Some question about the code and training time.
Thanks for you paper and code.
But I'm confused with some code.
In src/model.py
function get_score() -> function inner_one_step()
update_gate = T.exp(T.dot(ugW[:ln+nhiddens,an+ln-nhiddens:an+ln+ln],com)+ugb[an+ln-nhiddens:an+ln+ln]).reshape((len+1,nhiddens))
and in src/tools.py
function get_word()
update_gate = np.exp(np.dot(ugW[:ln+ndims,an+ln-ndims:an+ln+ln],com)+ugb[an+ln-ndims:an+ln+ln]).reshape((len+1,ndims))
I think they should be
update_gate = T.exp(T.dot(ugW[:ln+nhiddens,an+ln-nhiddens:an+ln+ln],com)+ugb[an+ln-nhiddens:an+ln+ln]).reshape((nhiddens, len+1)).transpose()
and
update_gate = np.exp(np.dot(ugW[:ln+ndims,an+ln-ndims:an+ln+ln],com)+ugb[an+ln-ndims:an+ln+ln]).reshape((ndims, len+1)).transpose()
Since the code
np.exp(np.dot(ugW[:ln+ndims,an+ln-ndims:an+ln+ln],com)+ugb[an+ln-ndims:an+ln+ln])
represent a vector
[e1_1, e1_2, ..., e1_ndims, e2_1, e2_2, ...,eln_1, eln_2, ..., eln_ndim]

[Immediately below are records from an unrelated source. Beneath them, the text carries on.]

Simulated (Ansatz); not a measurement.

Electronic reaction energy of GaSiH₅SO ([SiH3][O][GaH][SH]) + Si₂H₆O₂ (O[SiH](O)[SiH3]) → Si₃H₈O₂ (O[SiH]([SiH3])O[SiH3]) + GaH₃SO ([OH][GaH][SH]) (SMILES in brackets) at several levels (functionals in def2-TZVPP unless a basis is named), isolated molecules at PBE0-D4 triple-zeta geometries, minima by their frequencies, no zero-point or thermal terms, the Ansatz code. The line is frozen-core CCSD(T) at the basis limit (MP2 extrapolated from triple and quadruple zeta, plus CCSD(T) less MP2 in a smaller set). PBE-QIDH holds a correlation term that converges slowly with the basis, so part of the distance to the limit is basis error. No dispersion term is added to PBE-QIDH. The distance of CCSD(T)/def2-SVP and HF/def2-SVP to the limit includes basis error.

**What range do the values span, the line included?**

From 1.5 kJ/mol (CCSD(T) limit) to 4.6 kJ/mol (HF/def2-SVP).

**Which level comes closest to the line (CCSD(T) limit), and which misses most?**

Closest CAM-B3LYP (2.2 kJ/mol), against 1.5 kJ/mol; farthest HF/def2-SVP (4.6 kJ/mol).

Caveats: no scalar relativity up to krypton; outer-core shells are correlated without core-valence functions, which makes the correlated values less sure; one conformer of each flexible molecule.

where ei_j derived from the jth elem of ith character. So the reshape((nhiddens, len+1)) reshape the vector to
[e1_1, e1_2, ..., e1_ln,
e1_ln+1, e1_ln+2,...e1_ln+ln
...
eln_ndim-ln+1, ..., eln_ndim-1, eln_ndim]
which may supposed to be
[e1_1, e1_2, ..., e1_ndim,
e2_1, e2_2, ..., e2_ndim,
...
eln_1, eln_2, ..., eln_ndim]
In order to see the difference, I revised the code and ran it on CPU. But The memory occupation raised from 3GB(epoch 1) to 30GB(epoch 8). And it took 8000s per epoch.
The original code took 7000s per epoch and 2.6GB.
Did I misunderstand something?
Thanks!
I don't know if I have expressed it clearly. And my chinese is much better than English :D
@sevenights Hi,
I treat Theano as a legacy in deep learning and am not familiar with it anymore.
I would refer you to a better implementation there. It is with a modern library, i.e. dynet.
But in the greedyCWS, there is no need to calculate the update gate for word representation. In the paper
an update gate z (As in Figure 2), which has been shown helpless to the performance but requires uge computational cost according toour empirical study.
So I read the dy_model.py and get the same question.
update_gate = dy.transpose(dy.concatenate_cols([dy.softmax(dy.pickrange(update_logits,i*(wlen+1),(i+1)*(wlen+1))) for i in xrange(self.options['ndims'])]))
which I thought to be:
update_gate = dy.concatenate_cols([dy.softmax(dy.pickrange(update_logits,i*(self.options['ndims']+1),(i+1)*(self.options['ndims']+1))) for i in xrange(wlen)])